Lizzie Hadley SKIPPER
v.
SOUTH CENTRAL BELL TELEPHONE COMPANY, a corp.
SC 1591.
Supreme Court of Alabama.
July 9, 1976.*864 Charles C. Partin, Bay Minette, for appellant.
Atley A. Kitchings, Jr. and J. Richard Teel, Birmingham, J. B. Blackburn, Bay Minette, for appellee.
EMBRY, Justice.
The principal issue on this appeal is whether the trial court's oral instruction to the jury, was erroneous in requiring the jury to first find compensatory damages in order to award punitive damages.
Lizzie Hadley Skipper, plaintiff below, appeals from a judgment on a jury verdict that denied damages claimed of South Central Bell Telephone Company, defendant below, for wrongfully terminating her telephone service.
We affirm.
Facts
On 18 March 1974, the telephone company terminated Mrs. Skipper's service at her unlisted number, 937-8054, for nonpayment of her January bill. She claimed she had *865 never received notice that the January bill was due until she was called by the telephone company on 1 March. She testified that in this call she informed the telephone company she had, on 28 February, mailed a money order for the exact amount due, $33.87. The company's evidence was that two notices had been mailed to her before the call.
A money order for $33.87 was cashed by the telephone company the day before service was terminated. There was nothing on the money order to identify either an account number or a telephone number. Her unlisted telephone number could not be identified by the company's bookkeeping department without an account number shown on the remittance. The directory listed Lizzie Hadley, number 937-8739, but the account for that number was in the name of her former husband, Buford Hadley. It was to this account the $33.87 was credited. Mrs. Skipper says she made repeated requests that service be restored but that the telephone company demanded a new deposit of $75 as a condition to doing so. After she employed an attorney, service was restored without requiring her to put up a new deposit.
The Case
Mrs. Skipper's claim for damages was for wrongfully, and willfully terminating, and refusing to restore her phone service. She claimed punitive damages also, and alleged her injuries were loss of income, embarrassment, humiliation, and inconvenience. The telephone company answered, denied all, and asserted contributory negligence by Mrs. Skipper. On motion the latter defense was stricken. The verdict was for the telephone company. Mrs. Skipper moved for a new trial on the grounds that certain portions of the court's oral jury instruction were erroneous. The motion was denied.
The Principal Issue
May punitive damages be awarded only if there is actual injury which would authorize the jury to award compensatory damages?

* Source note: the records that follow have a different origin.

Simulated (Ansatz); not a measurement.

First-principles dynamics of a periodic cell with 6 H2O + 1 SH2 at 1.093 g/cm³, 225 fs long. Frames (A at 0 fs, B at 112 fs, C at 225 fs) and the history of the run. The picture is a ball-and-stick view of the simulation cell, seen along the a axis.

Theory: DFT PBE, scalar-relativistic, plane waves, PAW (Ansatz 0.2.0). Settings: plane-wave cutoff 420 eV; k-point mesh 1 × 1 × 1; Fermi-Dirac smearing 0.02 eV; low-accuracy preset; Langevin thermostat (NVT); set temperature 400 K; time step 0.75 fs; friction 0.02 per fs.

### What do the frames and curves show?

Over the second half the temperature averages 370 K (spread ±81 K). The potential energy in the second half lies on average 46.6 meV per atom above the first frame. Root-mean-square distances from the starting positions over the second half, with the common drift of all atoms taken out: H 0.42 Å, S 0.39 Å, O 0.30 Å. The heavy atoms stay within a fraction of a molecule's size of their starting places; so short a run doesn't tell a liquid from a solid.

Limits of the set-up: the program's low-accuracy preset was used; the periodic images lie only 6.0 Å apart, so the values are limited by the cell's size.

The governing principle is that no damages, compensatory or punitive, may be awarded unless the jury finds there has been actual injury.
The oral jury instructions contained:
"Now, the Plaintiff has asked for damages in two forms. One is the compensatory damages. And the purpose of awarding compensatory damages is to fairly and reasonably compensate the injured party for loss or injuries sustained. Compensatory damages are intended as money compensation to the party wronged to compensate her for her injury and other damages which have been inflicted upon her as a proximate result of the willfull and wanton act of the defendant." (emphasis added)
It also contained:
"In this particular case there have been no figures as to the actual damages. In other words, she has not come out and said `I was done `X' dollars worth of damage.' But she has testified that she had some type of communicationyou heard the evidencewith her mother. She has alleged embarrassment, harassment and several other things in the Bill of Complaint. And if you are reasonably satisfied from the evidence in this case, from what you have heard, that this was a consequence of the willful and wanton negligence of the Telephone Company, in that event, you may find compensatory damages.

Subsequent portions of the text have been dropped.